Programmable optical and digital parameters

The maximum number of programmable optical parameters is given by the number of mirrors of the DMD, which is approximately 4 million. The count of digitally programmable parameters, however, depends on the decoder utilized. Specifically, for the Fashion MNIST classification task, the linear classifier requires only 1,000 parameters. In the task of Fashion MNIST reconstruction, the parameter count increases to approximately 90,000. For human face detection, the requirement is around 310,000 parameters, and for pedestrian tracking, the model uses around 1 million programmable parameters.

Training of digital decoder

For the tasks beyond classification, we start with low-dimensional vectors derived from the deep optical encoder—the multiple-scattering cavity. Using these vectors, we train a digital decoder based on a neural network, with the objective of minimizing the mean squared loss relative to the ground-truth target values in our training dataset. The dimensions for each target differed according to the tasks: 28 × 28 for Fashion MNIST image reconstruction, 15 sets of keypoints for human face keypoint detection and four bounding box coordinates for pedestrian detection. The architecture selected for the decoding neural network is an MLP, which incorporates batch normalization before each activation function. The ideal depths and widths of the hidden layers are determined by conducting a neural architecture search, randomly initialized at least 100 times to select the best architecture for the digital decoder. The same activation function, chosen among relu, tanh and sigmoid functions, is used during each search. All training instances are conducted on the NVIDIA A100 Tensor Core GPU via Google Colab.

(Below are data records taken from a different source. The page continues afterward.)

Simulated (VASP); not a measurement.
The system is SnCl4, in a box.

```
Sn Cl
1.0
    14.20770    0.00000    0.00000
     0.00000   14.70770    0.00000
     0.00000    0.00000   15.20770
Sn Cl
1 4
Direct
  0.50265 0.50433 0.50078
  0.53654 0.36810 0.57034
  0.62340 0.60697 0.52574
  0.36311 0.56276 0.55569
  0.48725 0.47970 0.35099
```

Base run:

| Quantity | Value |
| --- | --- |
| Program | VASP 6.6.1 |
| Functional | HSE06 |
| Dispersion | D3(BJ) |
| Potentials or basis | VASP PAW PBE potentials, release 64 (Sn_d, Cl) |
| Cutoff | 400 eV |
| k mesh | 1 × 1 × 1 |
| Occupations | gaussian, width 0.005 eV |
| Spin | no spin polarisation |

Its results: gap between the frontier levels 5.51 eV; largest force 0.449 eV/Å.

Fashion MNIST image reconstruction task

In the Fashion MNIST34 image reconstruction task, we train an MLP as a digital decoder using pairs of 16 output modes (inputs) and ground-truth Fashion MNIST images (targets) to reconstruct the original images from the speckle patterns. To optimize the decoder’s architecture, we employ neural architecture search, varying both depth and width to identify the best architecture for the decoder. We primarily study and compare two cases. Case 1, speckle features generated from a linear random projection through complex media, followed by quadratic detection on the optical field (to generate linear optical features, we follow the methods described elsewhere24); case 2, speckle features generated from nonlinear random mapping via a multiple-scattering cavity, again followed by quadratic detection on the optical field. In both scenarios, we ensure that the number of modes remains consistent, making the reconstruction quality comparable between the two cases. For the first case, the optimized decoder comprises a two-layer MLP. For the second case, the optimized decoder utilizes a four-layer MLP, both with the same activation sigmoid function. We further evaluate the reconstruction using a test dataset.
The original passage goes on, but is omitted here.